Boko Haram Insurgency Displaces 1.4 Million Children: UNICEF

Nigerian terror group Boko Haram's continued insurgency in Nigeria and surrounding West African countries, has forced 1.4 million children to flee their homes, according to new figures released on Friday by the United Nations Children's Fund.

The UNICEF report said that the terror group has uprooted 500,000 children in the past five months alone. Boko Haram has increased its attacks following the country's March elections that saw Muhammadu Buhari become the first ever opposition leader to manage a peaceful transition to power in a historic vote.

"Each of these children running for their lives is a childhood cut short," said Manuel Fontaine, UNICEF Regional Director for West and Central Africa. "It's truly alarming to see that children and women continue to be killed, abducted and used to carry bombs."

The report said that the group had displaced more than a million children in northern Nigeria and more than a quarter of a million children from neighbouring countries.

"In northern Nigeria alone, nearly 1.2 million children—over half of them under five years old—have been forced to flee their homes. An additional 265,000 children have been uprooted in Cameroon, Chad and Niger," the charity said in a statement.

The radical Islamist group have used children as targets and recruits in their war on the Nigerian state, with the aim of establishing its own Islamic caliphate in the country's northern regions. In January, the militant group released shocking images of child soldiers at a training camp in northeastern Nigeria.

In April 2014, Boko Haram kidnapped more than 270 schoolchildren from the village of Chibok, the majority of whom have still not been found.

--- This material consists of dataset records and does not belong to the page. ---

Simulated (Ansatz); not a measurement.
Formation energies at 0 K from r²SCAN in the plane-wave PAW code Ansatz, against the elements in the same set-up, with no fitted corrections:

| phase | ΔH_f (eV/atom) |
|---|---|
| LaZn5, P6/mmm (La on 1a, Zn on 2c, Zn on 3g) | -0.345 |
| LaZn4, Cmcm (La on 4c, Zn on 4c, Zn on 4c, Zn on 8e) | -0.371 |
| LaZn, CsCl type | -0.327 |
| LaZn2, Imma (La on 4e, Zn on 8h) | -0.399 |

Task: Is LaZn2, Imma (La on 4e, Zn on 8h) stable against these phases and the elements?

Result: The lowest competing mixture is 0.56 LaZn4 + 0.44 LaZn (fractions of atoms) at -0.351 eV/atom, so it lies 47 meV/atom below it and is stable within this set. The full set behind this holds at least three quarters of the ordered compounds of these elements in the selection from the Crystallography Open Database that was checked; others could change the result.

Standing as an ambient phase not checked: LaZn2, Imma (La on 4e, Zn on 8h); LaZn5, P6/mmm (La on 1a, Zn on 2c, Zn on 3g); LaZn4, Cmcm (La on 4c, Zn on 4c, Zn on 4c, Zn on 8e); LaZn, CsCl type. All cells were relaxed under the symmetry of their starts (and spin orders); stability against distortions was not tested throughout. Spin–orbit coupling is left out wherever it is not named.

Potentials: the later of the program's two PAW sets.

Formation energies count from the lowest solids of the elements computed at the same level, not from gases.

The Nigerian military began a military operation against the group in February this year, focused on the country's northeastern regions and the group's heartland of the Sambisa Forest.

According to the Council on Foreign Relations' Nigeria Security Tracker, Boko Haram killed over 10,000 people in 2014, the deadliest year since the beginning of their six-year insurgency. President Buhari has pledged to drive Boko Haram out of the country by equipping the military with the training and ammunition, that he says was lacking under the leadership of former President Goodluck Jonathan.